In a paper from today’s edition of Science (Detecting Novel Associations in Large Data Sets), Reshef et al. propose a new measure of correlation which they call the maximal information coefficient (MIC). The authors have their focus on detecting and ranking correlations in large and high-dimensional dataset. They argue that previous measures of correlation lack at least one of the following properties:
- Generality – the correlation coefficient should be sensitive to a wide range of possible dependencies, including superpositions of functions.
- Equitability – the score of the coefficient should be influenced by noise, but not by the form of the dependency between variables
These requirements sound sensible, but note that the consequential metric goes far beyond traditional measures of correlation, and rather towards what I would think of as a general pattern recognition algorithm that is sensitive to any type of systematic pattern between two variables (see the examples in Fig. 2 of the paper). One could probably argue about the second requirement, though, because there would be a certain sense in having more complicated relationships rated lower due to typical probability/parsimony arguments, but I can also see the argument against that.
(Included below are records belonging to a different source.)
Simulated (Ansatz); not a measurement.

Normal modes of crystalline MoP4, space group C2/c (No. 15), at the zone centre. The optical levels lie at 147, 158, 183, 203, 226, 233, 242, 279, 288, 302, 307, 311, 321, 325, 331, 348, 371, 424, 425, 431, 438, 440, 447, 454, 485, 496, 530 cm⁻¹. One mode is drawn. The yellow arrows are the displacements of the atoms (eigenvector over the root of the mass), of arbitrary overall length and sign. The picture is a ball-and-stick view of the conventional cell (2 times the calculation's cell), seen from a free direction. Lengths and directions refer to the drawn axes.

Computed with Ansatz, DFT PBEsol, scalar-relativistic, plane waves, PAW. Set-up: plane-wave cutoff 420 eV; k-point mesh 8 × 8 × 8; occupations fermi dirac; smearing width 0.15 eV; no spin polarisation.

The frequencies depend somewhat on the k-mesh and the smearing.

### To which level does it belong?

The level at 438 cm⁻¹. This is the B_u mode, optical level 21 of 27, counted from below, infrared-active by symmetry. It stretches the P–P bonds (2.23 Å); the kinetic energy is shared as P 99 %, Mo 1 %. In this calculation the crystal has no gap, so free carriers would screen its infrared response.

Anyway, the authors go on showing that that the MIC (which is based on “gridding” the correlation space at different resolutions, finding the grid partitioning with the largest mutual information at each resolution, normalizing the mutual information values, and choosing the maximum value among all considered resolutions as the MIC) fulfills these requirements, and works well when applied to several real world datasets. There is a MINE Website with more information and code on this algorithm, and a blog entry by Michael Mitzenmacher which might also link to more information on the paper in the future.
Interesting, I guess, would be whether this method can be extended to higher-dimensional correlations.
ADDITIONAL COMMENTS 05.04.12: There is some additional discussion on the properties of MIC as a statistical estimator at science and at the blog of Andrew Gelman that are probably of interest, most importantly relating to the critique by Noah Simon & Robert Tibshirani, as well as the comments by Gorfine, Heller & Heller.
ADDITIONAL COMMENTS 06.02.13: Justin B. Kinney made me aware of some follow-up work of Gurinder Atwal and his that questions the claimed “equitability” properties of MIC. A discussion of this paper, including a response by Michael Mitzenmacher in the comment thread and counter-response by him, can be found on Andrew Gelman’s blog.